New sole-CEO Leo Apotheker wants the enterprise-software powerhouse to be more responsive to customers.






Leo Apotheker Chief Executive Officer, SAP.

Leo Apotheker's appointment as SAP's sole CEO is more significant than many in the IT industry realize, SAP co-founder Hasso Plattner said. How so? The 37-year-old software company needs a change agent, and Apotheker is it.

Plattner and Henning Kagermann -- who, until last week, shared CEO duties with Apotheker -- are the old guard, Plattner said in a conversation at SAP's recent Sapphire conference. Apotheker, on the other hand, doesn't have the same deep, personal ties to the company, making it easier for him to recognize the big changes needed to keep SAP relevant in a fast-changing industry. "We're not creative enough," Plattner said. Apotheker himself said the task at hand is to take SAP to the next stage of its evolution. "We started out automating back-office functions," he said. "SAP today is all about enabling clarity and transformation of business, which takes us into a whole different category of applications."
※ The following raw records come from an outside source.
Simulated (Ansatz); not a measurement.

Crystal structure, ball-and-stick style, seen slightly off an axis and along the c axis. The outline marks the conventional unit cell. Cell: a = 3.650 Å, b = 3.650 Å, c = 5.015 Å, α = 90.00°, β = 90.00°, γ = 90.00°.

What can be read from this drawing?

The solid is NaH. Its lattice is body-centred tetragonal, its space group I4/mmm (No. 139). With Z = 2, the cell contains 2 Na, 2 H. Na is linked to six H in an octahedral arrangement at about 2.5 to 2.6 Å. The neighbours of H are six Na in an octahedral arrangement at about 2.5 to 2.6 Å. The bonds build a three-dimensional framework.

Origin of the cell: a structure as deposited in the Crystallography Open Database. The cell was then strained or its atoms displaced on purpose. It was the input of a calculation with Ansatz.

Apotheker wants SAP's culture to become more agile, responsive, and customer-centric. In one sign of that, SAP has agreed, at the behest of its customers, to meet certain performance benchmarks before it institutes price hikes for the annual maintenance fees that customers pay.

There's some change on the product front. SAP's Business Objects division recently launched an enterprise search and business intelligence tool called Explorer that utilizes an in-memory database. The company also is pushing into cloud computing and virtualization, though it hasn't fleshed out details on its strategy and deliverables.

Business Objects Explorer lets nontechnical employees search large data sets within their organizations using natural-language questions and keywords. They can compare results with other search results using bar graphs and pie charts.